The goal of this milestone report is to provide exploratory analysis and describe the goals of the text prediction app. I provide a report of summary statistics from the dataset.
For this Capstone Project, I’ll build a Shiny app that will suggest words based on text entered by the user. I’ll build a probabilistic model, based on Markov chains and trigrams, to provide word suggestions derived from a training set of data. The training set consists of word data from blogs, news sites, and tweets.
library(tm)
library(wordcloud)
setwd("/home/antonio/Downloads/Coursera-Swiftkey/en_US")
con1 = file("en_US.news.txt", "r")
con2 = file("en_US.blogs.txt", "r")
con3 = file("en_US.twitter.txt", "r")
For convenience, we use a subset of the training data during this exploratory analysis.
newsData <- readLines(con1, n = 2500, encoding = "UTF-8", warn = FALSE)
blogsData <- readLines(con2, n = 2500, encoding = "UTF-8", warn = FALSE)
tweetsData <- readLines(con3, n = 2500, encoding = "UTF-8", warn = FALSE)
close(con1)
close(con2)
close(con3)
As the 3 datasets (blogs, news, and tweets) will be used to train the text prediction model, we merge them before exploration.
# merging data
newsData <- paste(newsData, collapse= " ")
blogsData <- paste (blogsData, collapse= " ")
tweetsData <- paste (tweetsData, collapse = " ")
textData <- paste(tweetsData, blogsData, newsData)
# a glimpse of the content before cleaning
str(textData)
## chr "How are you? Btw thanks for the RT. You gonna be in DC anytime soon? Love to see you. Been way, way too long. When you meet som"| __truncated__
Punctuation, whitespace, and numbers will be omitted from the text prediction model. I use the tm package to clean the data.
# setting up source and corpus
review_source_text <- VectorSource(textData)
textCorpus <- Corpus(review_source_text)
#turn to lowercase
textCorpus <- tm_map(textCorpus, content_transformer(tolower))
#remove all punctuation
textCorpus <- tm_map(textCorpus, removePunctuation)
#take out whitespace
textCorpus <- tm_map(textCorpus, stripWhitespace)

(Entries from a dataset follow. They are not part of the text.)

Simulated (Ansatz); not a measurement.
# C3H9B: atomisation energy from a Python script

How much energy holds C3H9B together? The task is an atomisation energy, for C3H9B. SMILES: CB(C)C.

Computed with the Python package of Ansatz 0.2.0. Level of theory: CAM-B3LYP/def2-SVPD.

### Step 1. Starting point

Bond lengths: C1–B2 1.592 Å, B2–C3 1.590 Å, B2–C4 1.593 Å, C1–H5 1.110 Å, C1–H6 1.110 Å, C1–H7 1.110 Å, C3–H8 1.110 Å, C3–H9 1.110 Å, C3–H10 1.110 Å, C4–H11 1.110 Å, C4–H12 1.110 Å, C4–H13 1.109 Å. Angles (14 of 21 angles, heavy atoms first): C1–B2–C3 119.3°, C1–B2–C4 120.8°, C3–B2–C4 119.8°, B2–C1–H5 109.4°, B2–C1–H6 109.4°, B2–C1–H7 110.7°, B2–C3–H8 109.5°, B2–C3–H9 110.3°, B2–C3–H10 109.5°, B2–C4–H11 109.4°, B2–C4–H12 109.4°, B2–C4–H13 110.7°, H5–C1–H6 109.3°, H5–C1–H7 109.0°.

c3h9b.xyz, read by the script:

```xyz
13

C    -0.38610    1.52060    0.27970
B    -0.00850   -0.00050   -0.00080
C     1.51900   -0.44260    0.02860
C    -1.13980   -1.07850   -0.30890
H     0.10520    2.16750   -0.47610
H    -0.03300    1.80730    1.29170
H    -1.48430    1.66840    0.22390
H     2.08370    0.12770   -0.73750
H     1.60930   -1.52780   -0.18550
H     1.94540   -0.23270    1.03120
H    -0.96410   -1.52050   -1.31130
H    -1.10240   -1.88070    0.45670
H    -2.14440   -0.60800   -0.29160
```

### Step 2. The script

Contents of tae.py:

#one version of the corpus will be explored with stopwords, as stopwords are often useful while completing typed text
textCorpusNoStopwords <- tm_map(textCorpus, removeWords, stopwords("english"))
#Document term matrix
dtm <- DocumentTermMatrix(textCorpus)
dtm2 <- as.matrix(dtm)
#find the most frequent words (considering stopwords)
frequency <- sort(colSums(dtm2), decreasing=TRUE)
frequency[1:10]
## the and that for with you was this have but
## 10767 5675 2373 2324 1650 1619 1413 1130 1121 1110
#Document term matrix
dtmNoStopwords <- DocumentTermMatrix(textCorpusNoStopwords)
dtm2NoStopwords <- as.matrix(dtmNoStopwords)
#find the most frequent words (considering stopwords)
frequencyNoStopwords <- sort(colSums(dtm2NoStopwords), decreasing=TRUE)
frequencyNoStopwords[1:10]
## said will one like just can time new get now
## 756 638 631 579 578 491 444 415 409 365
words <- names(frequency)
wordsNoStopwords <- names(frequencyNoStopwords)
Trigrams are groups of three adjacent words, and are derived from the training set. The more frequent a trigram is, the higher is its probability to appear as suggested text to complete a phrase.
library("RWeka")
TrigramTokenizer <- function(x) NGramTokenizer(x,
Weka_control(min = 3, max = 3))
trigramDtm <- DocumentTermMatrix(Corpus(VectorSource(textData)),
control = list(tokenize = TrigramTokenizer))
trigramDtm2 <- as.matrix(trigramDtm)
#find the most frequent trigrams
trigramFrequency <- sort(colSums(trigramDtm2), decreasing=TRUE)
trigramFrequency[1:12]
## a lot of one of the i don t i can t it s not i didn t
## 83 80 79 45 43 42
## it s a going to be i m not the u s don t know i want to
## 42 40 38 37 36 35
trigrams <- names(trigramFrequency)
Word clouds provide a visually amenable way to explore the training dataset. The most common words appear larger.
Trigrams will be the base of our Markov prediction model.
Although they are usually filtered while doing text analysis, the stopwords included in the training set for the model will be useful due to their highly frequent use. Minimal response time while doing common typing is a desirable feature for a text predictor.
The exploration without stopwords is only a curiosity, as they will remain useful for the Shiny app.
Implement a Markov chain for text prediction using bi-grams or trigrams. A profanity filter will also be implemented to exclude curse words from the training set.